Superintelligence and Complexity

Jun 16, 2016 20:46

I just finished chapter 10 of Bostrom's Superintelligence, on Oracles, Genies, Sovereigns, and Tools. It has been one of the more disappointing chapters of the book. Since I've followed along these sorts of debates for a long time, I've never really been convinced that the "tool AI" approach was "bad" in the way Bostrom and Yudkowsky seem to claim.

I'll present a few of my issues with the chapter here. The overall theme is going to be the difference between machine learning and autonomous systems, and the varying complexities of different intelligence tasks.

First, when discussing a "genie with a preview," he notes that the "preview" option could be applied to a sovereign as well. Just having finished listening to the audiobook of superforecasters, I'm inclined to take this "preview" possibility a bit more seriously. With current human forecasters, making predictions 100 days into the future is possible. And getting up to 300 days or so is possible with cooperative groups of superforecasters. But everyone's judgement falls to chance (or below) before getting five years out. The proposed reason for this is somewhere between the inherent unpredictability of dynamical systems and the combinatorial explosion of possible interacting factors. If we assume that it gets exponentially more difficult to predict as time extends outward, that gives us a range of about 10x from "normal humans" to "top human performance," which matches my intuitions reasonably well. An AI could be strongly superhuman by being about 100x as good a predictor as the best humans. This would certainly make it an invaluable strategic asset for anyone, with value approaching that of the world's economy. This would correspond to about twice the difference between average predictors and the best predictors, which means it would be able to predict events about 2 years in the future as well as most people can predict the next few months to a year. If the government of a small country had access to this they would be able to outpredict and outnegotiate the entire world's intelligence community handily. But if they wanted an oracle or a genie to give them a preview of a plan of action, by the time the preview reached the 2 year long mark it would be as uncertain as a normal human's prediction. And this is for an intelligence 100x as smart as the best coordinated groups of humans!

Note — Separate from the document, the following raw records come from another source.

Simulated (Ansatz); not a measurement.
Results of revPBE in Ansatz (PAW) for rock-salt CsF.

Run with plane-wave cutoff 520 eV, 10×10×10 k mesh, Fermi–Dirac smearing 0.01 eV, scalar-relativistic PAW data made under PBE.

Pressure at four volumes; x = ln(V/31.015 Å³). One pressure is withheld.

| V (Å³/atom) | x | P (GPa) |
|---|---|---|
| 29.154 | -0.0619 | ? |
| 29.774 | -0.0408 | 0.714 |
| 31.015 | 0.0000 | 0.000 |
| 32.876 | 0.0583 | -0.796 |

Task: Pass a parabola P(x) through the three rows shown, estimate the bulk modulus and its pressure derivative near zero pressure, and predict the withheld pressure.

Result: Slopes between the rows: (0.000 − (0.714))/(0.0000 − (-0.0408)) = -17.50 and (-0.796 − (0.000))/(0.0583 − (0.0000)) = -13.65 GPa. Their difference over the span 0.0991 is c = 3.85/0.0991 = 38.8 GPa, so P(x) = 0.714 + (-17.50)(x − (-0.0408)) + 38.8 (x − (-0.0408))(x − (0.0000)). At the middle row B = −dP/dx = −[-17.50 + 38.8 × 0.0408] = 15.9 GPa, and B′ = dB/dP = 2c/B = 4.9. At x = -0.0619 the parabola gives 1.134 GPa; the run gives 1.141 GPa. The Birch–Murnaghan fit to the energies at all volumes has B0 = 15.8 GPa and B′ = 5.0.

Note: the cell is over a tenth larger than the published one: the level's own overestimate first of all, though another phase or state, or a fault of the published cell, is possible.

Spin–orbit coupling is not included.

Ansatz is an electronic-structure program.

Having this kind of preview on a genie is great! Very few individual tasks that one might give a genie (especially constrained by some amount of domesticity) would have substantial direct impacts on that timescale. Most could be accomplished in days. But a sovereign is designed to have free reign over the long term. If it decided to take a course of action that it thought was most likely to lead to interstellar colonization, it would run out of certainty long before it got to the nearest star.

This has a side benefit, as well! If a superintelligence understood its own uncertainty, it would be less inclined to move toward the sort of "hair-braned scheme" thinking that leads to a certain amount of the nervousness and hand-wringing in the friendly AI community.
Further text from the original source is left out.